Figure 4. Mean return and turnover of the baseline and RL trading strategies. (A) Episodic mean strategy return of buy & hold, baseline, and RL strategies for high (a = 1.1), mid (a = 1.3), and low noise (a = 1.6) in 31 evaluation episodes. The gray dashed lines connect mean log returns across strategies for all individual episodes. The blue line connects the mean of all episodes with 95% bootstrapped confidence intervals. (B) Turnover per episode: comparison between baseline and RL strategy. Lower noise results in a more persistent signal, decreasing baseline turnover, but a higher quality signal, resulting in the RL policy to increase trading activity and turnover.

It is also informative to compare the amount of trading activity between the baseline and RL strategies (see Figure 4B). The baseline turnover decreases with an increasing signal-to-noise ratio (higher a), as the signal remains more stable over time, resulting in fewer trades. In contrast, the turnover of the RL trading agent increases with a higher signal-to-noise ratio, suggesting that the agent learns to trust the signal more and reflecting that higher transaction costs, resulting from the higher trading activity, can be sustained, given a higher quality signal. In the high noise case (a = 1.1), the RL agent learns to reduce trading activity relative to the other RL strategies, thereby essentially filtering the signal. The turnover is high in all cases due to the high frequency of the signal and the fact that we are only trading a small inventory. Nonetheless, performance is calculated net of spread-based transaction costs as our simulator adequately accounts for the execution of individual orders.

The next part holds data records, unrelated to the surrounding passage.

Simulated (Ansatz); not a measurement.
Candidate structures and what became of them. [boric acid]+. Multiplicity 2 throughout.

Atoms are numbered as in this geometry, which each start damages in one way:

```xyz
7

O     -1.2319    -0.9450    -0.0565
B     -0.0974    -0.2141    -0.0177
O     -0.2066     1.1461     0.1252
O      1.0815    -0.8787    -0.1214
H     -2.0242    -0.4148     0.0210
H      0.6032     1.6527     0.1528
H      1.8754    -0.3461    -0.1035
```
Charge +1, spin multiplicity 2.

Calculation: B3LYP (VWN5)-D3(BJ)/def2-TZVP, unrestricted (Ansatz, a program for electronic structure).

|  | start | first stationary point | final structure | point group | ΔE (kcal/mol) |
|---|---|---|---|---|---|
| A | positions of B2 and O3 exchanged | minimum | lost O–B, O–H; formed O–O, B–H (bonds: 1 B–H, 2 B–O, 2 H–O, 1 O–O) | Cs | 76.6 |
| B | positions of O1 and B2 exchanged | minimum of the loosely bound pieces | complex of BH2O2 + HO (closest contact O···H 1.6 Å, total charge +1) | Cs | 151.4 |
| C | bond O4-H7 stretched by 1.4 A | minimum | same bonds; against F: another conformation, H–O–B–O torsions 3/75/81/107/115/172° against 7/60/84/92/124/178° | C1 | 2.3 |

Table 1 lists action statistics for all RL policies, including how often actions are skipped, and the price levels at which limit orders are placed, grouped by buy and sell orders. With the least informative signal, the strategy almost exclusively uses marketable limit orders, with buy orders being placed at the bid and sell orders at the ask price. With better signals being available (a = 1.3 and a = 1.6), buy orders are more often placed at the mid-quote price, thereby trading less aggressively and saving on transaction costs. Overall, the strategies trained on different signals all place the majority of sell orders at the best bid price, with the amount of skipped actions varying considerably across the signals.

TABLE 1

Table 1. Actions taken by RL policy for the three different noise levels: the first row shows how often the policy chooses the “skip” action.

5.2. Robustness evaluation on recent data

To evaluate our results on more recent LOB data, we also trained RL policies using 4.5 months of AAPL LOB data from the second half of 2022 (2022-07-01 to 2022-11-13) and evaluated on 1.5 months of held-out test data (2022-11-14 to 2022-12-31). Figure 5 shows account curves over the evaluation period for all 3 noise levels. For low (a = 1.6) and medium (a = 1.3) noise levels, the RL policies, again, beat the baselines by a significant margin and increase profits significantly. For a low-quality signal with high noise levels (a = 1.1), the RL policy performs similarly to the losing baseline strategy and also doesn't make a profit. Interestingly, the strategy also does not learn to stop trading altogether, which would represent a superior policy in this case. This could be due to a common problem with RL: effective exploration. The local optimum of not trading could not be found using an epsilon-greedy exploration policy in this case. Overall, even though macroeconomic and financial market conditions in 2022 differed markedly from 2012, our results support the conclusion that the RL policies can utilize similar market micro-structure effects in both periods to improve the execution of a trading strategy based on a price forecast signal.

FIGURE 5

Figure 5. Robustness check: account curves for second evaluation period 2022-11-14 to 2022-12-31, comparing RL performance to baselines for three noise levels. Across all noise levels, the RL strategies produce a similar level of out-performance during this period than during the original period in 2012. For a high noise signal (a = 1.1), neither the baseline nor the RL policies are profitable. In this case, our RL strategy performs similarly to the baseline and does not learn to stop trading completely. This supports the hypothesis that similar micro-structure effects can be utilized in more recent periods, during a different macroeconomic landscape.

6. Conclusions

Using Deep Double Dueling Q-learning with asynchronous experience replay, a state-of-the-art off-policy reinforcement learning algorithm, we train a limit order trading strategy in an environment using historic market-by-order (MBO) exchange message data. For this purpose we develop an RL environment based on the ABIDES (Byrd et al., 2020a) market simulator, which reconstructs order book states dynamically from MBO data. Observing an artificial high-frequency signal of the mean return over the following 10 seconds, the RL policy successfully transforms a directional signal into a limit order trading strategy. The policies acquired by RL outperform our baseline trading algorithm, which places marketable limit orders to trade into positions and passive limit orders to exit positions, both in terms of mean return and Sharpe ratio. We investigate the effect of different levels of noise in the alpha signal on the RL performance. Unsurprisingly, more accurate signals lead to higher trading returns but we also find that RL provides a similar added benefit to trading performance across all noise levels investigated.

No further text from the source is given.